Francis Fukuyama has been hailed in Britain and the US as a supporter of the Iraq war who has now courageously defected to the anti-war camp and shredded the neoconservative arguments justifying it. If that were so, it would be quite a coup.

The American philosopher and political economist made his name in 1992 with his influential bestseller The End of History and the Last Man, written after the cold war and fall of the Berlin Wall, in which he argued that wars of ideology had ended in the permanent triumph of democratic capitalism. An early neoconservative, at 53 Fukuyama is the nearest thing to a seer in America's foreign policy establishment. He would be a powerful recruit to the "realists", liberal internationalists or other Washington factions that are hostile to neoconservatism.

Yet his new book, After the Neocons, the peg on which the story of his defection rests, undermines this dramatic interpretation. On the narrow point of Iraq, Fukuyama points out on page two that he was "never persuaded of the rationale for the Iraq war". True, he had been an Iraq hawk four years before the invasion, but a year before September 11 2001 he "finally decided that the war didn't make sense".

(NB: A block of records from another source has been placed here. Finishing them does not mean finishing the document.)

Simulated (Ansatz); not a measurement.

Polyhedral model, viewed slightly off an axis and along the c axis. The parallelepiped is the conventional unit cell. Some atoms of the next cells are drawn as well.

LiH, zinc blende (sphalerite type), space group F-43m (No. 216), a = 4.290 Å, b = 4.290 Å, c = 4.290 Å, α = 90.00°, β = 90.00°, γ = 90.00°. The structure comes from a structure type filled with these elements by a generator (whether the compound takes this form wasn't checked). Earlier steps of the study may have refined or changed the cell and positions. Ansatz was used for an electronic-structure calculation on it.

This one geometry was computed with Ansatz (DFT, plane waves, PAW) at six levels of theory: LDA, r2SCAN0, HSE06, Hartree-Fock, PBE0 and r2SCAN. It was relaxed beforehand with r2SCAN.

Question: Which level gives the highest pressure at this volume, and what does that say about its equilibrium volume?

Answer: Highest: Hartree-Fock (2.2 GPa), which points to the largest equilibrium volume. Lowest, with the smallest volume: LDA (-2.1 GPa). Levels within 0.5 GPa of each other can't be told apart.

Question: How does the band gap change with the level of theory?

In the online Wall Street Journal editorial page, Bret Stephens recently sought to shake this claim of consistency. He cited an article written in the paper only five days after the fall of Baghdad in 2003 that contained "not a word... to suggest the misgivings Mr Fukuyama claims to have been harbouring for a year". But the article does not really justify this criticism. If Fukuyama did not mention his earlier doubts, he expressed sharp misgivings about the future: "[The fall of Baghdad] is likely to mark the zenith, for a while, of our perceived strength, both in a military and a political sense. As the hard work of reconstructing Iraq begins, images of the lightning maneuver war will fade into new ones of American soldiers as policemen; cheering, liberated Iraqis will turn into quarrelsome and demanding subjects."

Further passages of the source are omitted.